Graph Technologies are Helping Sunset CISC
Modern native graph databases are designed using simple pointer-hopping to quickly traverse large databases. But these operations are not efficient on Complex Instruction Set Computers (CISC). In this article I show how the graph industry is helping innovative organizations design a new generation of hardware optimized for massively parallel graph analytics.
Last month, Apple announced it is dropping the Intel x86 CPUs and moving to it’s own custom silicon CPUs built around the ARM processors. This is one of the most significant changes in the computer industry in the last 20 years. And although it is an expensive undertaking for Apple, in the long run it will also benefit many consumers that never purchase an Apple product.
If you are not familiar with the Intel x86 architecture, it is a classic example of a CISC. The current Intel x86 chips evolved from early designs by adding a few new instructions each generation. This was done by well intentioned engineers that wanted to speedup processing of an existing processor by adding a highly specialized instruction that might be useful for a single application while remaining compatibility with their current installed base.

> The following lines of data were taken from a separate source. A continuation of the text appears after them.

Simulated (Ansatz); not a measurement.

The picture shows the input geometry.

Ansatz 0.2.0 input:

Over the years the current Intel x86 instruction set grew to a bloated 1,505 instructions. And every additional instruction required additional silicon real estate. But like many good ideas, they are eventually toppled due to the complexity of their design and the challenges of testing their functionality. It is unreasonable to ask the Intel chip designers to continually maintain compatibility with the past and remain the lowest cost and highest performance solution for new workloads. Intel’s latest security vulnerabilities show this is an unavoidable outcome of complexity.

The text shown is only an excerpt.